Legal costs could add $20bn to Hurricane Ian insured losses

Attorneys already "actively soliciting clients" in hardest hit areas

Legal costs could add $20bn to Hurricane Ian insured losses

Catastrophe & Flood

By Jen Frost

Litigation costs could add between $10 billion and $20 billion to insured losses from Hurricane Ian, according to the Insurance Information Institute.

“Based on the past history of lawsuits following Florida hurricanes and the state’s very litigious environment, we expect a large volume of lawsuits to be filed in the wake of Hurricane Ian,” Mark Friedlander, Triple-I corporate communications director told Insurance Business.

Trial attorneys are “already on the ground” and soliciting business in some of the hardest hit areas, Friedlander said.

Most lawsuits are expected to involve the distinction between flood and windstorm losses, with Ian having brought record storm surge and flooding to parts of Southwest Florida.

“Litigation expenses could add $10 billion-$20 billion to the total insured losses from Hurricane Ian,” Friedlander said. “This will be a key element in the solvency of struggling regional insurers who are already facing financial challenges.”

This year has seen the failure of six Floridian insurance carriers, and this was prior to category four Ian making landfall in the state in late September.

Early industry estimates have suggested that Ian has the potential to drive insured losses of upwards of $50 billion.

Onshore property insured losses could be between $42 billion and $57 billion, Verisk Extreme Event Solutions has forecast.

CoreLogic, meanwhile, has pegged potential industry costs at between $28 billion and $47 billion.
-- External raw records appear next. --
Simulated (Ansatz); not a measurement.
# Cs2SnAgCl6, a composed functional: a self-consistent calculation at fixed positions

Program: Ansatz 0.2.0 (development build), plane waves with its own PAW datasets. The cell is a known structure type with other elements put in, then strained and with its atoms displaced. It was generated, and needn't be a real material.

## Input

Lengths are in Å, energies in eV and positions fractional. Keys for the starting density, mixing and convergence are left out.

At the lower end of the upper scale, DBRS Morningstar has put the event’s potential insured loss price tag at between $25 billion and $40 billion.

Policyholders now have two years from the hurricane’s landfall to file claims under the statute of limitations.

Florida accounts for 79% of all US homeowners’ claims litigation despite only representing 9% of total claims, according to figures shared by the Florida governor’s office.